Being Good at Monopoly Makes You an Asshole

It’s a balmy Saturday afternoon and I’ve found myself seated around a table of my closest friends, heavily entrenched in a game of Monopoly: The Mega Edition. It’s essentially what amounts to be a (mercifully) expedited version of the classic game.

This particular game of Monopoly I’m being subjected to cruel japes & mockery – “Here’s $25 for Reading Railroad, shove it up your ass.” But other trips around the board have been friendlier.

Some games my fortune was entirely reversed. It was me riding high on Boardwalk and sniveling at the garbage people who couldn’t afford a one-night stay. It was me spitefully throwing $8 in single Monopoly bills at the poorest player, laughing as they scooped it up from the table.

My worthless empire has withered into nothingness. I resign to the pool, alone, amidst the laughter of my play money rich friends.

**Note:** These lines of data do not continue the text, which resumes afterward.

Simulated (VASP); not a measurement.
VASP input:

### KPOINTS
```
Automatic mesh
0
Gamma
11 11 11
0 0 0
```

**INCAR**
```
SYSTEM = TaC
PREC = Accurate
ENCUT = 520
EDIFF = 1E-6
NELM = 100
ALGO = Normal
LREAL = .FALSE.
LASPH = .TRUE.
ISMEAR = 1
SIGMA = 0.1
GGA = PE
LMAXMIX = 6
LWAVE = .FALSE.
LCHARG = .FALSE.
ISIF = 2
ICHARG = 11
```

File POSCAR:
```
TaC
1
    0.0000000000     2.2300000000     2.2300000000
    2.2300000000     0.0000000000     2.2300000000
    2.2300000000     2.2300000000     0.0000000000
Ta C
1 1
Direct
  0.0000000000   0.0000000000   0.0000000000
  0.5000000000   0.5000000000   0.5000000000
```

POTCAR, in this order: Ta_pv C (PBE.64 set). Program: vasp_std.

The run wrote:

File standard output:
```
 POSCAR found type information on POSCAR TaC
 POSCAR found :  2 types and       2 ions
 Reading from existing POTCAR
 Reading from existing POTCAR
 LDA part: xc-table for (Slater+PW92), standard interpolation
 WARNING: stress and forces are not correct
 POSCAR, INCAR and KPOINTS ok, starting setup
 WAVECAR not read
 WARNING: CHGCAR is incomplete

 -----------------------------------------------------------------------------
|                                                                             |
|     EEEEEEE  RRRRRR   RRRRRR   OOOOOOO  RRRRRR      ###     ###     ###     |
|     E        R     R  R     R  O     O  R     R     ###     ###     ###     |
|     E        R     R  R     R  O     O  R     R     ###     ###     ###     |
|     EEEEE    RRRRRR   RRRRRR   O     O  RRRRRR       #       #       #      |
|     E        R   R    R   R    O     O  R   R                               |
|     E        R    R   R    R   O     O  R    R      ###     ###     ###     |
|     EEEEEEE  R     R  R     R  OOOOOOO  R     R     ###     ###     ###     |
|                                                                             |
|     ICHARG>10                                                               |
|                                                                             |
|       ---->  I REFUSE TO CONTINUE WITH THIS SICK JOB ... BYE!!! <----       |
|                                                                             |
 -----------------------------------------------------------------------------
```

And while this more modern variation of the game has its notable differences, I discover one element remains the same – winning at Monopoly makes you an asshole. But why?

monopoly

Turns out there’s actually psychology behind this. One research article published in 2012 suggests the money-empathy gap is entirely real – the more money or success one person has instinctively makes them less humane. Who would have thought that a person’s financial management skills would factor into the psychology of a board game?

And how did researchers arrive to this conclusion? By testing participants using the classic game of Monopoly – only this version was rigged.

These excerpts are taken from a New York Magazine article,

One of the players, a brown-haired guy in a striped T-shirt, has been made “rich.” He got $2,000 from the Monopoly bank at the start of the game and receives $200 each time he passes Go. The second player, a chubby young man in glasses, is comparatively impoverished. He was given $1,000 at the start and collects $100 for passing Go. T-Shirt can roll two dice, but Glasses can only roll one, limiting how fast he can advance.

It starts out innocently enough, I suppose. But then things really get moving,

T-Shirt isn’t just winning; he’s crushing Glasses. Initially, he reacted to the inequality between him and his opponent with a series of smirks, an acknowledgment, perhaps, of the inherent awkwardness of the situation. “Hey,” his expression seemed to say, “this is weird and unfair, but whatever.”

And that’s when full blown Trump syndrome takes over completely,

… whatever discomfort he feels seems to dissipate. He’s a skinny kid, but he balloons in size, spreading his limbs toward the far ends of the table. He smacks his playing piece (in the experiment, the wealthy player gets the Rolls-Royce) as he makes the circuit—smack, smack, smack—­ending his turns with a board-shuddering bang! Four minutes in, he picks up Glasses’s piece, the little elf shoe, and moves it for him. As the game nears its finish, T-Shirt moves his Rolls faster. The taunting is over now: He’s all efficiency. He refuses to meet Glasses’s gaze. His expression is stone cold as he takes the loser’s cash.

I don’t know why I was surprised to learn there’s a reason some people flat out refuse to play Monopoly. Some people just hate to see their friends and family become The Wolf of Wall Street.

the wolf of wall street

It’s easy to see how this money-empathy gap applies to life outside Monopoly — but this article isn’t really about class issues. I’m not really concerned with any of that.

I’m really just looking for an apology from my friend who made his racecar perform a lewd act on my dog after I lost all my money. It’s a tragic metaphor for life.